The Challenge of Being Poor at America’s Richest Colleges

I recently read an article on Forbes that really pulled on my heart strings. It was about society’s and policy’s continual focus on making elite higher education more accessible to low income students, but the gap that exists between receiving an acceptance letter and the next 4 years on campus. Overall, the challenge for low-income students does not end with admittance to a prestigious university, and it can be argued that unfortunately it seems really only begin at that point.

When we think of collegiate rights of passage, typically the first things that come to mind involve dining hall meals, all nighters and living in a dorm. However, for students who are financially privileged, collegiate rights of passage often also include spring break excursions to exotic locations, buying the $250 textbook, and having the ability to purchase an expensive and polished looking suit for a last minute job interview or career fair. To illustrate the economic disparities between students at prestigious institutions, as the Forbes article points out “At Harvard, 45.6% of undergraduates come from families with incomes above $200,000 — in other words, incomes in the top 3.8% of all American households.”

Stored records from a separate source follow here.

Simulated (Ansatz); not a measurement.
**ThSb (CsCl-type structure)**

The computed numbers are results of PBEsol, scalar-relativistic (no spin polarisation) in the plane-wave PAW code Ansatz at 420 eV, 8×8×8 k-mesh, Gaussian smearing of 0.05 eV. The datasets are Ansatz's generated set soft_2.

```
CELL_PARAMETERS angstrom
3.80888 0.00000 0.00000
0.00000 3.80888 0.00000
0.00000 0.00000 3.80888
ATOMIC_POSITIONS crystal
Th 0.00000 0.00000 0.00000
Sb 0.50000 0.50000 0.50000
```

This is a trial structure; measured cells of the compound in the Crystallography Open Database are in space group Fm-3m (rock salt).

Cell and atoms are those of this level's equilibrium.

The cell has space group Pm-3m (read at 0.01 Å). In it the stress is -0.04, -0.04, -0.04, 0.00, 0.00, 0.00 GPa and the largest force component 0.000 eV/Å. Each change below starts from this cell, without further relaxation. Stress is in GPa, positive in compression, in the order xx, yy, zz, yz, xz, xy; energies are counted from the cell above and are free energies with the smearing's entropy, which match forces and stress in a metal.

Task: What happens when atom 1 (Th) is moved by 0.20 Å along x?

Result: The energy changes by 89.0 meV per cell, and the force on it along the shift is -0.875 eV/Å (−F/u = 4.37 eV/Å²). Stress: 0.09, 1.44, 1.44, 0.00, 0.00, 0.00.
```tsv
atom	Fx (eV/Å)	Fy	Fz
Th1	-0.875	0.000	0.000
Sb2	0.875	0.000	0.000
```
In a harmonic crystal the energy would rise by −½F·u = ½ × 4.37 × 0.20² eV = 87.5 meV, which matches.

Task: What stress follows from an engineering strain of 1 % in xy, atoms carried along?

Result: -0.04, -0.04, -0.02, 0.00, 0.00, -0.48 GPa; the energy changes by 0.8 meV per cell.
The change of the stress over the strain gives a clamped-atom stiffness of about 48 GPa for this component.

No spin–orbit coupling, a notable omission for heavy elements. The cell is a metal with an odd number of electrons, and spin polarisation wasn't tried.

Overall, I find this data to be troubling, as our elite institutions are not nearly as diverse as we would like to think. I also cannot help but wonder of the role that technology can play in this issue – for both leveling the playing field and resources available for students of less privileged socioeconomic backgrounds, and exacerbating the differences the experiences they have.

Is there such a thing as technological inequality on our college campuses?

Technological inequality is having the refurbished tablet PC or even being without a laptop, when your classmates are all sporting trendy MacBook Pros, retailing at over $1,000. Technological inequality is not being able to check your email throughout the day on the smartphone that you cannot afford, and missing that message about last minute extended office hours. Technological inequality is missing precious moments of valuable study time, because you do not have the ability to download the latest flashcard mobile app to study your Spanish vocab on the go.

I just wanted to create this post to raise awareness about the role that technology can play in perpetuating inequality on campus. I am aware that some schools have laptop loan programs, but the real problem is more systemic and deeper than that. Technology is nearly synonymous with innovation, and those of us in higher education, whether it is administration, student life, teaching, or tech, can use that innovative spark to find a solution for these issues.


Crowdfunding Higher Education with Nakoo

Crowdfunding is arguably one of the most important technological developments we have seen this decade. For some background information on crowdfunding for those who are maybe less familiar with it, check out this informational video:

While crowdfunding has typically focused on small business and entrepreneurial developments, it actually has many creative uses and funding higher eduction is one of them! I’m very inspired by the efforts of Nazia Mintz-Habib, and her organization Nakoo, which is beginning to spin the wheels in motion for revolutionizing the way we fund education. Nakoo is a Kiva meets Kickstarter effort. Kiva is a non-profit organization which allows people to loan money to aspiring business starters and entrepreneurs in underdeveloped or impoverished countries, and Kickstarter is the world’s largest funding platform for creative projects. However, unlike Kiva, the money donated through Nakoo is not a loan – Nakoo is an online platform which brings students in need of tuition support together with contributors or companies who can fund them. In case you were wondering, Nakoo also means “tallest tree” in the Mayan language.

Prospective students can put together a profile on Nakoo’s website, including information such as the school they attend, the amount of funding they need, and any other relevant personal information. So far, Nakoo has only launched 1 month ago, and is featuring 4 students on its Alpha version while looking for feedback from users.

I’m very excited to follow the growth and development of Nakoo, and think crowdfunding is a very creative and tech-savy way for raising the needed funds to attend college. However, part of me also fears that resources such as Nakoo and their success could take away from the bigger picture and the larger conversation that needs to be had, such as the fact that higher education is quickly becoming more of a necessity, but also less and less affordable for many. I hope that this technological outsourcing to crowdfunding platforms does not take away from the urgency of creating better institutional support and institutional funding or an overhaul of the federal financial aid system that has increasingly become compromised of high interest loans.

While we can only wait and see what the future may hold for making higher education more accessible and affordable, Nakoo is definitely an organization to keep on your radar!